Visiting scholar tackles race and the Supreme Court

Historian Orville Vernon Burton shares his work with Exeter history students.

By
Sarah Pruitt '95
May 13, 2022

Historian Orville Vernon Burton discusses the work behind his book Justice Deferred: Race and the Supreme Court with Lauren Jebraili ’23.

In early May, the U.S. Supreme Court landed squarely in the national spotlight with the unprecedented leak of a draft opinion that would revoke the abortion rights guaranteed in 1973’s Roe v. Wade. Barely a week later, Exeter’s Department of History hosted a visit by the award-winning historian Orville Vernon Burton, co-author of a new book on the Court’s three-century-long history on race.

A native of South Carolina who has held named professorships at Clemson University and the University of Illinois, Burton has written numerous books on American history and has served as an expert witness for minority plaintiffs in voting rights and discrimination cases across the United States.

During his visit to the Academy, Burton gave a lunchtime seminar on “Taking History to Court” in the Latin Study and an evening talk at the Class of 1945 Library, during which he discussed Justice Deferred: Race and the Supreme Court, which he wrote with the civil rights lawyer Armand Derfner. He visited two sections of History 553: Law and American Society, taught by History Instructor Kent McConnell, a longtime mentee and friend.

Finally, Burton sat down for a conversation with Lauren Jebraili ’23, an upper in the Law and American Society class. Jebraili, who grew up in the Washington, D.C. area, plans to major in history. She spoke with Burton about the cases that inspired him to write Justice Deferred, along with issues of freedom of speech and religion, balancing the power of federal and state government, and today’s Supreme Court, among other topics. 

Here are some edited excerpts from their conversation:

 

What made you focus on writing about the law and history [in Justice Deferred]?
We really thought this was a time that people needed to understand how the Supreme Court works. And we use this book not as a case book, not as a legal book, but as a history of race in America as seen through the eyes of the Supreme Court, using the Supreme Court as a lens to understand the history of race and race relations in America.
We talked in class about the Barnette v. West Virginia case [in which a school tried to expel students for refusing to say the Pledge of Allegiance]. What do you think about the line between freedom of speech and freedom of religion — and how far do we actually have those freedoms under the law?
On that case, it's very clear [that the students] were following their religious tenets, and that should be a freedom of [religious] expression. It gets more tricky with other things, like hate speech or encouraging violence and things like that. This is a tough issue, and will continue to be, and the court changes over time on this issue. I see it and worry about what's going on in, in fact, our universities about who can speak and who cannot speak.
When you were writing Justice Deferred, were there any cases specifically that you wanted to ensure were there?
We looked at thousands of cases and discussed those that were most relevant to how the law has been interpreted and changed over time. In the first case dealing with African Americans, the federal government was sued by John Quincy Adams, the former president, in the Amistad case [United States v. The Amistad, 1841]. The Court found for the Africans, and then it begins to go the other way. I learned so much from looking at the dissents. We used to so often excuse people for their times — "Oh, well, that was earlier and people didn't know" — but the dissents often showed that other people knew, at the same time, what was right.

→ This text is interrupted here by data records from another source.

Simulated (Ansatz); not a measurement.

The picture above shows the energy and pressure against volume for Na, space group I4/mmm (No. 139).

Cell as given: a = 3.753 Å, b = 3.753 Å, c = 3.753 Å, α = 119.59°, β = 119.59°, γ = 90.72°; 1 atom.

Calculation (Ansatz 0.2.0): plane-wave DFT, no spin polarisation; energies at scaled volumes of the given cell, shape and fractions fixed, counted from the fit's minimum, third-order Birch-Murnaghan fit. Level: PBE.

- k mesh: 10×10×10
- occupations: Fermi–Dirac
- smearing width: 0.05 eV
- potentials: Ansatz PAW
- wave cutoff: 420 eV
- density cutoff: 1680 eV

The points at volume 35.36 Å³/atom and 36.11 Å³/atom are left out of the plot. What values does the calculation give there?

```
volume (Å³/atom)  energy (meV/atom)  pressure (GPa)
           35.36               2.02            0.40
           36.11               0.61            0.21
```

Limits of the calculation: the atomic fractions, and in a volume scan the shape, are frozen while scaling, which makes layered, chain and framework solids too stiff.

The [Court’s] defining of race itself I find very fascinating. The Naturalization Act of 1790 limited naturalization to free white persons. In 1870, you have a change because of the 14th Amendment, which says that African Americans can be naturalized. In 1922, a Mr. Ozawa believed that they had changed the law enough that it no longer applied to people…like himself, who had been born in Japan [but came to the United States as a child]. The Supreme Court hemmed and hawed and finally they said that what [the law] actually meant was that you had to be Caucasian. The next year, a Mr. Thind, whose ancestry actually went back to the Caucasian Mountains — a real Caucasian — applied for citizenship. The Court tried to provide some rationale for its decision [to deny him] and finally decided that “Caucasian” really meant “white.”

The case that really speaks to me because this is what I grew up with [is 1967’s Loving v. Virginia], which said Black and white and people of other races could marry…The Supreme Court has dealt with all these issues, and really, so do we in this book. That's not the most important case, but I think it catches the confusion of — what is race? There is no such thing. The Court has struggled time and time again to define race.

That’s really interesting. That would be the crucial part, because when you want to have discussions about race in the first place, you're working on the assumption that race is an actual thing, but it's really just a concept.
That’s right. It’s a social construct that we have put together. And yet, it means something legally, or has. We've tried to move away from that, I think, with the 14th Amendment. The 13th, 14th, and 15th Amendment are part of the Constitution, and I think if Supreme Court justices read those…as broadly as they read [the First, Second, and Third Amendments], it seems to me there's no problem, although they've been ruling the other way in the last few years.
 
I wanted to ask about Roe v. Wade, and whether that case is less about abortion rights and more about — does the state have the right to determine the abortion [question] or does the federal government have that right? What are your thoughts on that?
I truly believe that the 13th, 14th and 15th Amendments, which Abraham Lincoln is responsible for — they all are done in his name and his legacy — changed the Constitution. Before that, everything was relegated to the states. But the 13th, 14th and 15th Amendments give Congress the right to pass these laws that expand individual liberty to protect them in those states where they are not protected. Lincoln took what we think of as positive liberty — and also what I call our mission statement, the Declaration of Independence — and put it into our rule book, the Constitution, so that these rights are guaranteed.
As a teacher, what is the main thing you want to teach students about the law and how the law should be working?
What I’m concerned about is that I think democracy is in a crisis that it has not been since 1860. The very things that Lincoln faced in 1860, we’re facing today…When you ask me the most important cases, it’s these cases that are trying to keep people from being able to vote. That's the opposite of what a democracy is. I want [students] to see that people have been able to make positive changes, that groups of people like Martin Luther King, and many, many before him, came together to get unjust laws changed. This is something that Lincoln understood, I believe. It's important that we can do something, and the basis of that is the vote.